Recognizing the changing environment and political context in which teachers and other education personnel work, on 17 January 2019, ETUCE has kicked-off a new two-year project: “YOUR TURN! Teachers for trade union renewal”. During the project lifetime (2019 and 2020) all education trade unions across Europe are to meet and to exchange on what is needed so that all education personnel, especially those who are under-represented or most marginalized, are aware of and supported in their right to organise. Through this project, ETUCE is to look in-depth into the main patterns of employment, including the emergence of precarious work among new and young teachers, professional issues, and the way workers are empowered and represented through trade union renewal.

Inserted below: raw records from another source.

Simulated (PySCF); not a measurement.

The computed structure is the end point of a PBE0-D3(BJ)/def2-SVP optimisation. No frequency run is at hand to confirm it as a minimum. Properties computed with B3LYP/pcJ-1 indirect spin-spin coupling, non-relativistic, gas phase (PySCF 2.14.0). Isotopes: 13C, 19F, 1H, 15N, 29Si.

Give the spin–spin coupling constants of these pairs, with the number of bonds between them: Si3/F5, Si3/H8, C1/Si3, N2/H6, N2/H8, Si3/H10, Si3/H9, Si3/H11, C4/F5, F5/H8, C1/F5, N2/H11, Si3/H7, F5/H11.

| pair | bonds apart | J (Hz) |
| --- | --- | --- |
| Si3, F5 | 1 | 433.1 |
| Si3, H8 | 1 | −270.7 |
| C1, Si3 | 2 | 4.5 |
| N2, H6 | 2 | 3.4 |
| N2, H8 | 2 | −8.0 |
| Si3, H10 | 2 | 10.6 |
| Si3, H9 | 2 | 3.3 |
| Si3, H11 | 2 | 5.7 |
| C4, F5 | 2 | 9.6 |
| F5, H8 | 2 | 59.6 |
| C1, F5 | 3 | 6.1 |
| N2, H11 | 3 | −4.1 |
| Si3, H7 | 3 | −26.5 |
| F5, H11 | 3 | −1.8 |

By looking at the root causes of the public education crisis, with this project, education trade unions embark on a journey which connects the global, regional and national challenges to the needs of the communities. Schools are the central ‘battlefields’ to regain a shrinking public space and engage new, under-represented and marginalized workers. This can only be done through a process of trade union renewal.

In doing so, ETUCE puts at the centre of its action the right of all children to quality education, the defence of trade union rights, decent working conditions and professional prerogatives of all teachers and other education personnel. The goal is simple: that fear to join a union is reduced, that stereotypes are challenged, and all workers in the sector regain ownership of all aspects of their profession and a democratic space by having their say and becoming active in trade unions, by feeling at home within their unions and by looking at the future with shared values. In that way, education workers and their trade unions can contribute to a fairer Europe.

European Director Susan Flocken pointed out that, “at the ETUCE Special Conference held on 27-28 November in Athens, ETUCE member organisations asserted the importance of trade union renewal. The major themes of that discussion were captured in the resolution, ‘Shaping the future of Europe: The role of education trade unions’. Strong trade unions depend on active and committed members. That is not new: it is part of trade union history and roots.

Unlike in the past, however, the education trade union movement acts today in a such an environment where the role of the market and private, for-profit sector in delivering education is championed, where extreme individualism and scepticism about the value of public services mine the basis of solidarity. This context means that, though it is vital, it may also be challenging to involve young and new teachers in trade union work, and to ensure that trade unions fully benefit from the diversity of their members to build strength and sustainability.

Ms Flocken went on to stress that “member organisations in Europe have varied histories and experiences that correspond to their national contexts and trade union cultures. There are no magic solutions for union renewal, but in keeping with the best traditions of trade unionism and education, this project will facilitate serious and in-depth exchanges of experience so that education trade unions can learn from each other.”